Communication In American Literature Essay

2950 words - 12 pages

American literature has changed since the industrial revolution. As a child matures into an adult, so has American literature grown to include the problems faced in reality. The word “fiction” transformed from the fairy tales of romanticism to the reality of realism in America. Authors such as: Clemens, Howells, Chopin, Eliot, Faulkner, and Anderson have all assisted the move from dreams to reality. Dramatists O’neill and Miller have written plays that have changed the way social circumstances are viewed by Americans. Americans, as portrayed by American writers, have been plagued with an inability to communicate feelings through speech, yet from the industrial revolution to post second World War, American writers have portrayed the unuttered words of feeling in novels, poems, plays, and short stories.

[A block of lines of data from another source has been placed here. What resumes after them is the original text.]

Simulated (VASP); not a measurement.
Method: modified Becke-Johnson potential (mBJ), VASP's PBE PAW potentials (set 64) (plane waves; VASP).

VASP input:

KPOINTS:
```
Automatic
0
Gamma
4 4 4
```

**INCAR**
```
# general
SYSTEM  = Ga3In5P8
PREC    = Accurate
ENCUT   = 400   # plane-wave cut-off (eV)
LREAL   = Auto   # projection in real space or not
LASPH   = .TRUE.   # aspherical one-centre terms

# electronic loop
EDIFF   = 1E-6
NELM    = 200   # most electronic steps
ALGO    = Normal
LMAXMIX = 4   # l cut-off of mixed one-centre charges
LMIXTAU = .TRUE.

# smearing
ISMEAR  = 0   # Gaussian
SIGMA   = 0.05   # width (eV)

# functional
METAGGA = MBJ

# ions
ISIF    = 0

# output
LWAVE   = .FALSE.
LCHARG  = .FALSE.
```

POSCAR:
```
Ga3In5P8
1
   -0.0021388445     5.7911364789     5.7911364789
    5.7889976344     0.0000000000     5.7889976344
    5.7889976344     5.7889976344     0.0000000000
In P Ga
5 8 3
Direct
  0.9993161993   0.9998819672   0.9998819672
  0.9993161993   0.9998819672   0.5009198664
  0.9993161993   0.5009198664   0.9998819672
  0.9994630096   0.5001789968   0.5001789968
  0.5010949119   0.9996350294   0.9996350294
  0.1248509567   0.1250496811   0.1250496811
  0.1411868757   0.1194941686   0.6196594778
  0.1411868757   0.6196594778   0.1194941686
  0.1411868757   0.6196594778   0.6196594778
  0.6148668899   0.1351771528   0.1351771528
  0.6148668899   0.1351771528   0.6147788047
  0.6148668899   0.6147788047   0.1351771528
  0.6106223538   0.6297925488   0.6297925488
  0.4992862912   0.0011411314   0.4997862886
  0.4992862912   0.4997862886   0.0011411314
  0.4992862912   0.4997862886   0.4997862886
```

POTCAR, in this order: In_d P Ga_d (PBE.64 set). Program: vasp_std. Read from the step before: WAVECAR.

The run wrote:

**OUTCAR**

Communication is important to the life of human beings, yet communicating feelings in words has never been top priority in American literature. A characters thoughts and feelings rarely surface, resulting in a conflict of sorts with other characters. Communication in realistic literature displays body language in great detail, as well as characters personal thoughts and reactions to stimuli. Samuel L. Clemens, described by The Oxford Companion to American Literature as a “journalistic humorist in the frontier tradition” (Hart 162), wrote several compositions pitting romanticism against realism. In Clemens’ Huckleberry Finn, a moral dilemma between characters is not addressed in words, but in thoughts. Realistically, humans do not express speech or take action before thinking; therefore, the documentation of thought is more accurate than the blurting out of ideas. When Huck is faced with the moral dilemma, he deliberates within himself saying; “I was trembling, because I’d got to decide, forever, betwixt two things, and I knowed it. I studied a minute, sort of holding my breath, and then says to myself: ‘All right, then, I’ll go to hell’”(Clemens 168). The dilemma of whether to turn in a runaway slave grips Huck’s heart, and like most all human beings the struggle is not put into words to others, but is sounded silently within. Clemens understood realism, and placed an emphasis on a social issue burning hot in his day. He took a fictional character and gave him a mind, and let the audience, the reader, view his expression of communication within himself. Words communicate thoughts, yet thoughts in fictional realism are the expressions of characters that cannot express their thoughts into words.

Clemens barely scratched the surface depicting the problems with communicating in America. W.D. Howells, a realist, focused his works on the here and now, the immediacy of time, and critical social issues. In Howells’ text’s, human beings are exposed as creatures of thought, not expression. Alan Trachtenburg, author of The Incorporation of America, spoke of Howells as a writer who was notorious for...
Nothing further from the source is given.